Australia, June 16 -- New South Wales Land and Environment Court issued text of the following judgement May 16:

1. On Wednesday 20 July 2022, sometime between 7:19pm and 9:38pm, Ms Shereen Kumar was killed by Vincent Carlino in their home in Dural. Ms Kumar and Mr Carlino had been in an "on and off" relationship for approximately 17 months, and at the time of Ms Kumar's death they were sharing a home. Ms Kumar was 43 years old, and Mr Carlino was 37 years old.

2. Mr Carlino pleaded guilty to one count of murder on 23 April 2024 in the Downing Centre Local Court and was committed to this Court for sentence. He adhered to his plea on 3 May 2024.

3. The sentence hearing was conducted over two part-days, on 6 February 2025 and 7 April 2025. It is now my duty to determine the appropriate sentence for Mr Carlino. The devastating effect of Ms Kumar's murder on Ms Kumar's family including her children will be discussed later in these reasons, but now I will turn to the applicable sentencing principles, the events of 20 July 2022, the circumstances leading up to, and following, those events, and Mr Carlino's personal circumstances.

4. The maximum penalty for the offence of murder is life imprisonment (Crimes Act 1900 (NSW), s 19A). A life sentence must be imposed if the level of culpability involved in the commission of the offence was so extreme that the community interest in retribution, punishment, community protection and deterrence can only be met through the imposition of that sentence (Crimes (Sentencing Procedure) Act 1999 (NSW) ("Sentencing Act"), s 61(1)). The Crown Prosecutor did not submit that a life sentence should be imposed. I am not satisfied that a life sentence is appropriate for this offender.

5. A standard non-parole period of 20 years for the offence of murder has been specified by the legislature (Sentencing Act, s 54A).

6. Both the maximum penalty and the standard non-parole period are important statutory guideposts which need to be kept in mind when I consider all of the factors relevant to the sentencing task, assess their significance and then determine the appropriate sentence: Muldrock v The Queen (2011) 244 CLR 120; [2011] HCA 39 at [26]-[27]; Markarian v The Queen (2005) 228 CLR 357; [2005] HCA 25 at [51] (per McHugh J).

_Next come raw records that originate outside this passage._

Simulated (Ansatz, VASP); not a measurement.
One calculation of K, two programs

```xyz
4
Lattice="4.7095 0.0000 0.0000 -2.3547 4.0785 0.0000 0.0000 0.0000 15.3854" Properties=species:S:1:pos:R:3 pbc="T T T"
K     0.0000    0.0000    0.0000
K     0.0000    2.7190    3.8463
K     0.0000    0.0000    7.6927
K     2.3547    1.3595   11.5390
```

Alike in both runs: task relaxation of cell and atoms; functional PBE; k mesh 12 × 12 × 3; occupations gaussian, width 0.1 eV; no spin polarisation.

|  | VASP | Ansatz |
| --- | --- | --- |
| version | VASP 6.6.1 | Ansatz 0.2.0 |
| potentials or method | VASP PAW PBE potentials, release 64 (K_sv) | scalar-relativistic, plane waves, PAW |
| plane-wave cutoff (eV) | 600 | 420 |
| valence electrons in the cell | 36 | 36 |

7. The courts have recognised that significant weight should be given to general deterrence, denunciation and community protection when sentencing an offender who takes their partner's life, and that "[a] sentence must accord due recognition to the human dignity of the victim of domestic violence": Munda v Western Australia (2013) 249 CLR 600; [2013] HCA 38 at [54]-[55]; Quinn v R [2018] NSWCCA 297 at [243]-[245]. Indeed, it is clear that in recent years, community concern about the number of women killed by their male domestic partners or ex-partners has only become more acute.

8. It is of course also necessary to ensure the offender is adequately punished and is held accountable for his actions, that he is deterred from committing similar offences and that the harm done to the victims and the community is recognised. Further, it is important, both for the offender and the community, that the sentence should promote his rehabilitation to the extent it is appropriate. As for all sentencing exercises, some of the factors pull in different directions.